1491
I just finished this book by Charles Mann. I discussed his remarks on passenger pigeons in a post below. I had expected the book to be a survey of the ecological and cultural situation in the Americas immediately prior to European contact. However, this is not the case.
The book is intended to acquaint a general audience with results of recent archaeological and ethnological research regarding pre-contact American history and culture. (That's a mouthful). The emphasis is on findings which indicate that pre-contact population levels were much higher than popularly believed and that American civilization is more ancient and was more sophisticated than we might think.
The book is clearly the result of prodigious research and includes extensive notes and bibliography. At times, frankly, I found the detail regarding certain civilizations a bit mind-numbing. But Mann does make a persuasive case for his thesis.

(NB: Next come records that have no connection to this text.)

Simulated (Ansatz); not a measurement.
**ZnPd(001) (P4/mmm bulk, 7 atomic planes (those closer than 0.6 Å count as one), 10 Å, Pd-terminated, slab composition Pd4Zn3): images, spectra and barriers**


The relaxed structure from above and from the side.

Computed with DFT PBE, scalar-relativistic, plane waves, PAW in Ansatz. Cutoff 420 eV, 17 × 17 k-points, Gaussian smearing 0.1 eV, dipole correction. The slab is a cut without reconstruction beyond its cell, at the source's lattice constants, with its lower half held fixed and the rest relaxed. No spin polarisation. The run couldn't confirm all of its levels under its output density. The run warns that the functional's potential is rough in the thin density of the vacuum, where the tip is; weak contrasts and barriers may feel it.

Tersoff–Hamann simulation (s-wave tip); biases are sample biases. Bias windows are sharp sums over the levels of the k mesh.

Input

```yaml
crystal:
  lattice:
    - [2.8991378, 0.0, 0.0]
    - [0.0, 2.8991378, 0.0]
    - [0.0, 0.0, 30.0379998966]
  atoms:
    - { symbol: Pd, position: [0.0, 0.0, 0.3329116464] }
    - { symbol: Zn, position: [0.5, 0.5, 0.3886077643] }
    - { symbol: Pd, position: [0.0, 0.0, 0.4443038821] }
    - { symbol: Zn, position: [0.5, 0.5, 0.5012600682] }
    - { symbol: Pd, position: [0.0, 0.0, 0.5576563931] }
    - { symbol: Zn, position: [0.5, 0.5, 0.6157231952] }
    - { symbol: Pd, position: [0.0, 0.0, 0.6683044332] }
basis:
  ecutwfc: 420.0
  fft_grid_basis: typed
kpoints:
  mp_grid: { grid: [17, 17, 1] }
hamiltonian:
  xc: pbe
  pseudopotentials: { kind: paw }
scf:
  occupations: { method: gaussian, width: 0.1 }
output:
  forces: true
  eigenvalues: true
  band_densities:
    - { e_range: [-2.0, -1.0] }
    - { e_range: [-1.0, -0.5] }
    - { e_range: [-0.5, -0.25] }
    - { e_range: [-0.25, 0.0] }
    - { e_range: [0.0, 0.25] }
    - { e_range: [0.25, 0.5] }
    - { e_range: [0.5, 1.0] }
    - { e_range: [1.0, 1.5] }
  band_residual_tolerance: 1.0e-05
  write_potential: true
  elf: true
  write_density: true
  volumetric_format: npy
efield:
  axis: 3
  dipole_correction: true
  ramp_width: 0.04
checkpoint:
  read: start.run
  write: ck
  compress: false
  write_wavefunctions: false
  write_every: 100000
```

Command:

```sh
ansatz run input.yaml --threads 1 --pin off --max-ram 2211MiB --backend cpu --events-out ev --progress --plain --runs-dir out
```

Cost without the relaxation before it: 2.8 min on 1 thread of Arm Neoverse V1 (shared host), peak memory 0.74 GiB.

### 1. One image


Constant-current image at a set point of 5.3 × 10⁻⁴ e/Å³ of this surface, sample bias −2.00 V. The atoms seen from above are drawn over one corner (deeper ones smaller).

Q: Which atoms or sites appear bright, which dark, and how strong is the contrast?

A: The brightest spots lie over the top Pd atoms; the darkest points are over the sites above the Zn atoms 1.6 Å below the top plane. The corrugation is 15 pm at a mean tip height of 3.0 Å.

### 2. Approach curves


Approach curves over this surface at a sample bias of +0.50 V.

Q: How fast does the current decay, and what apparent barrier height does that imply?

He notes that pre-contact civilizations were more numerous than popularly believed and that they had a greater effect on the environment than we imagine. Pre-contact cultures did not preside over a largely untouched wilderness but extensively modified their surroundings. In North America, this involved extensive agriculture (maize) and forest burning. Mann also presents evidence that even in Amazonia, Indians planted "orchards" of fruit producing trees which transformed large sections of the Amazon basin. This was a rational response to the difficulty of clearing land in a culture without metal axes and poor soil quality which could not support intensive agriculture. Here is some additional detail on this issue.
Mann also includes an interesting chapter - "The Great Law of Peace" - on the link between American concepts of equality and liberty and Indian culture and spirituality. This chapter seemed to be somewhat brief to do the topic full justice. Check here for some additional thoughts on this topic.
Finally, a thought occurred to me as I read Mann's book which he does not address. Political scientists these days sometimes speak of strong and weak states. From Mann's book, I gathered the impression that the Inka and Mexica (Aztec) empires were strong states. They erected huge state buildings. Religion was state dominated and forced labor was extensively used by the Inka for road construction and other purposes. Spaniards marvelled at how clean and orderly were the cities of these two empires.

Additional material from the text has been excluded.